By Spencer Smith (spencera@oregon.uoregon.edu)
There are many email programs on the market today; some are even available free from the Internet. This article is to help you decide which email program would be best for you, depending on the way you access your email.
If you're satisfied with your current email program, congratulations! You should stick with it. Changing email programs can cause delays, problems, and even result in the loss of your email entirely.
But if you've been having problems doing what you want to do with your email and you're ready for a complete change, then please consider the information presented here. (Changing back and forth between multiple email programs will almost certainly cause you to lose email, so consider carefully.)
The email programs used most widely on campus are Pine and Eudora.
Pine is widely used because of its low overhead; it runs in a text-based environment (without buttons, menus, or other graphical enhancements) on virtually any computer, and it operates the same way from wherever you run it. Just about any computer that can use a modem or connect to the UO network can use Pine.

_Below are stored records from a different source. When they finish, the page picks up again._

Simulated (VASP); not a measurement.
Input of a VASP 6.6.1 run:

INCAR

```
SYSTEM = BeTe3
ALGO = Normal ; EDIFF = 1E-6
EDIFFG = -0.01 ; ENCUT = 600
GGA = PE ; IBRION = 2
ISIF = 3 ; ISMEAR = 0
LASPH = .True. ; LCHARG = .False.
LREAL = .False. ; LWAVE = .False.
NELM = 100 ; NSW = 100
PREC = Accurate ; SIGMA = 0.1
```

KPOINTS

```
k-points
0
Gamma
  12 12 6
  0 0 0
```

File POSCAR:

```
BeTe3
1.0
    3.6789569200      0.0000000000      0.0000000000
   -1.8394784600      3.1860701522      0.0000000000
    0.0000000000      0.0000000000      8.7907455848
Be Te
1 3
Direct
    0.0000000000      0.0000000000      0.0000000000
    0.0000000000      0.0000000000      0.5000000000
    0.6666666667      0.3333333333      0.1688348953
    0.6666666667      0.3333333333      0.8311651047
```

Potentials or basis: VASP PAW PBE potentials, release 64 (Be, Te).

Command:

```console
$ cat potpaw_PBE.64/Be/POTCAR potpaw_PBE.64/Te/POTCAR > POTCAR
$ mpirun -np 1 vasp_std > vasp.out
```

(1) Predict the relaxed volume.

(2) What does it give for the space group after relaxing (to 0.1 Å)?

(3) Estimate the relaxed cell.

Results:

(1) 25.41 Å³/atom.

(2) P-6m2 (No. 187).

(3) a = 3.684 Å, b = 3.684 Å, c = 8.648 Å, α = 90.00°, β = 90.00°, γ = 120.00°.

Eudora is widely used because it is free, has been available (and free) for a long time, and brings a graphical, point-and-click ease of use to email. Eudora also uses the Post Office Protocol (POP) method for handling email, which has long been the standard method for email programs to access email.
While POP has historically been the standard, in the last few years a growing number of email programs have been written using the Internet Message Access Protocol (IMAP). Mulberry, Eudora Pro, and Outlook Express are examples of email programs that use IMAP. There are differences in the way the two protocols work that will affect the way you read and use your email.
The main difference between POP and IMAP is where they keep their mail files. POP brings the mail onto the local machine (the machine you're using to read your email), and manipulates that email locally. IMAP keeps all the email on the server (e.g., DARKWING, GLADSTONE, OREGON) and manipulates the email files there.
Convenience. POP makes one connection to the email server and does all its transferring and negotiation at one time. It can easily filter and redistribute your email, since it has to read it all coming in anyway. And since it makes a local copy, you can save all your mail onto floppies or other storage directly.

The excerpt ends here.